Open timbrigham-oc opened 1 week ago
Hmm, I wonder if this it hitting the limits of the in-memory simple"database" Caldera uses. Do you have any profiling stats on the memory usage as well? I wondering if its constantly page swapping RAM.
*Ill admit, I dont think we have ever 50+ operations at 100+ steps.
Yeah, I could see that being a limiting factor. It's only (unusably) sluggish when there is an active operation and a bunch of historical data. I'm pretty sure my memory utilization was under 20% when I viewed it in top but no screenshot for proof. :)
It's also definitely something single threaded in Python that's getting caught up. Only one of the multiple cores in my test instance will get pegged to 100%. Didn't make sense at first since the two core machine was only reporting ~55% total in the Azure console.
I'll include more details when I end back up in the same situation. Gotta love iterative development on a process that uses lateral movement.. Blows up these counts in a hurry.

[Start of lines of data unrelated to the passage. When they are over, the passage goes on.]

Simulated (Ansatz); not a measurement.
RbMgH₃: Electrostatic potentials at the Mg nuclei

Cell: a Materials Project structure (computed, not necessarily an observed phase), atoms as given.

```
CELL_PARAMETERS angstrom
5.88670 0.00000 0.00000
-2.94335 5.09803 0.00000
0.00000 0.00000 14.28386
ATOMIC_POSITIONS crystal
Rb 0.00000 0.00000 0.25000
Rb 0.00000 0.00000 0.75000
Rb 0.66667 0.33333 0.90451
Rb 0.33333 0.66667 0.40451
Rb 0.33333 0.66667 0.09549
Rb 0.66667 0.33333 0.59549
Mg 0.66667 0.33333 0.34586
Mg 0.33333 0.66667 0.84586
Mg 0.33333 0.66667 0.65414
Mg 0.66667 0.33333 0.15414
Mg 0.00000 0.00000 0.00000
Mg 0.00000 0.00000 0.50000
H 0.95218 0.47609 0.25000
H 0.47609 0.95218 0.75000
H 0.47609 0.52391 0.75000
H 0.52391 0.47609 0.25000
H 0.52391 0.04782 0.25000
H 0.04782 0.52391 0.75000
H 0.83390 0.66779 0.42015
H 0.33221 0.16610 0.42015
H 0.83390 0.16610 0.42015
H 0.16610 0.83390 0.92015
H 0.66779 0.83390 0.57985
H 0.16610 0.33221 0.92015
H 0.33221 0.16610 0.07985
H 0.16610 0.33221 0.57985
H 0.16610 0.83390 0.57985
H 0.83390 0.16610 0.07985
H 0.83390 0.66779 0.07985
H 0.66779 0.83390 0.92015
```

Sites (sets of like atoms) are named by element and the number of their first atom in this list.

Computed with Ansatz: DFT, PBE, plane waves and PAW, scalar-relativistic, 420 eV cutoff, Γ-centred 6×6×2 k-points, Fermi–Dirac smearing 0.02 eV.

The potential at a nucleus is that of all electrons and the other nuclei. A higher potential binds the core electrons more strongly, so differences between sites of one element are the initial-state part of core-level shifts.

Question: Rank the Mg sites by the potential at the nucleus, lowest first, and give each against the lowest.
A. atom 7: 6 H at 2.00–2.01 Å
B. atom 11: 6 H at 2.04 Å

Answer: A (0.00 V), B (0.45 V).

Description My Ubuntu instance is seeing high CPU utilization from the Python instance running Caldera. This gets much more noticeable when there are a substantial number (~50 previously run operations in my testing) present, to the point where I get agent communication timeouts.
To Reproduce
Testing Restarting the Caldera server process does not help, and will (fairly quickly) return to the same CPU utilization patterns. I have a small API script which lets me bulk remove previous operations.. Removing old runs decreases CPU utilization.
Expected behavior Formerly executed engagements should not have an impact on CPU utilization for ongoing processes. I am guessing that while the operation is being executed links from former operations are still being evaluated and consuming CPU cycles, or something similar.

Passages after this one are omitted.